Changing a customer’s worldview is hard, expensive, and may even be impossible. When looking at the problem there are other solutions you should consider. In 2007 Lion Nation managed to turn a negative worldview issue into a positive for their brand Steinlager Pure.

A little bit on worldview:

Seth Godin defines a worldview as “the rules, values, beliefs, and biases that an individual brings to a situation”

He believes: “People don’t want to change their worldview. They like it, they embrace it and they want it to be reinforced.”

As a result, if you align the story you can confidently tell with the worldview the buyer tells herself, you win with the customer.



Prior to the introduction of Steinlager Pure in 2007 Lion had a couple of issues with the market and its premium product Steinlager Classic. For some time Lion’s main competitor had been moving the market to a premium product range, the hero being Heineken (which the competitor had a license to brew locally). Lion responded with Stella Artois, however this wasn’t producing the desired results. Likewise their locally brewed premium product Steinlager Classic had an image problem – it was believed the chemicals in Classic caused hangovers.

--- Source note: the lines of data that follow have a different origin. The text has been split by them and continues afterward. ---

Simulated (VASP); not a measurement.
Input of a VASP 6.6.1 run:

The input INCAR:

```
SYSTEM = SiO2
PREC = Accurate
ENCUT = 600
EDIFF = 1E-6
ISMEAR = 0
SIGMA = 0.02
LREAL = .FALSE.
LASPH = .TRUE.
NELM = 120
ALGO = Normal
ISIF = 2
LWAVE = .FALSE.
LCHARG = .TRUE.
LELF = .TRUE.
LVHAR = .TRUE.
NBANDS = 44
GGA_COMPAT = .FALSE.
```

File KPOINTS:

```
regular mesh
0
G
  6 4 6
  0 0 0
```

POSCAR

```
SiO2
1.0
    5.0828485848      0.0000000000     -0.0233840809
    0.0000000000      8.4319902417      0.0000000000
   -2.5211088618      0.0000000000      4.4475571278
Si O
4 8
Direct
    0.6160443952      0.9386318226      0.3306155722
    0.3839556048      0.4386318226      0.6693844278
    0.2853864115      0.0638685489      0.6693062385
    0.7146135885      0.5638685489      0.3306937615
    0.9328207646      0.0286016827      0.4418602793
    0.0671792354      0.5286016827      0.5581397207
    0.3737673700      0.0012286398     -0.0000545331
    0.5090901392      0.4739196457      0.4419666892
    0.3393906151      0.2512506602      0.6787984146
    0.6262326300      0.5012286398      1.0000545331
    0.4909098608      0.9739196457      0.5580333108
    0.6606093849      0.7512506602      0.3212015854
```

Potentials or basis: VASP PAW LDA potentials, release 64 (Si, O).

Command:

Steinlager Classic was first introduced into the market in 1957. Over the following 40 years the chemical hangover myth had built. Like most beers Steinlager Classic was brewed from all natural ingredients and didn’t contain any added chemicals. The most probable reason for the hangovers was that Classic was a premium beer, with 5% alcohol vs. the standard NZ beer, which was 4%. That is 20% more alcohol per serve.

To compete Lion had two choices:

  1. Change customers’ worldview by convincing the customer that there weren’t chemicals
  2. Tell customers a story that matched their worldview.

They launched Steinlager Pure. The worldview they played on was “Steinlager Classic is stronger” whereas Pure is ‘as it says on the tin’. The respective brand messages became:

Steinlager Classic: A crisp clean bite

Steinlager Pure:

  • No Additives, no preservatives
  • Capturing the purity of New Zealand (”Keep it Pure” was embossed on the label)
  • A green bottle – signalling purity and premium
  • Pure advertising played up a key NZ worldview, with NZ as the world’s underdog, punching above her weight as per this William Defoe example.

Key Takeaways:

  1. Your products and services must always have a view of your customers’ worldview
  2. If they aren’t aligned you need to assess the cost of changing your customers’ worldview vs. moving your product towards it, enhancing the stories your consumers tell themselves.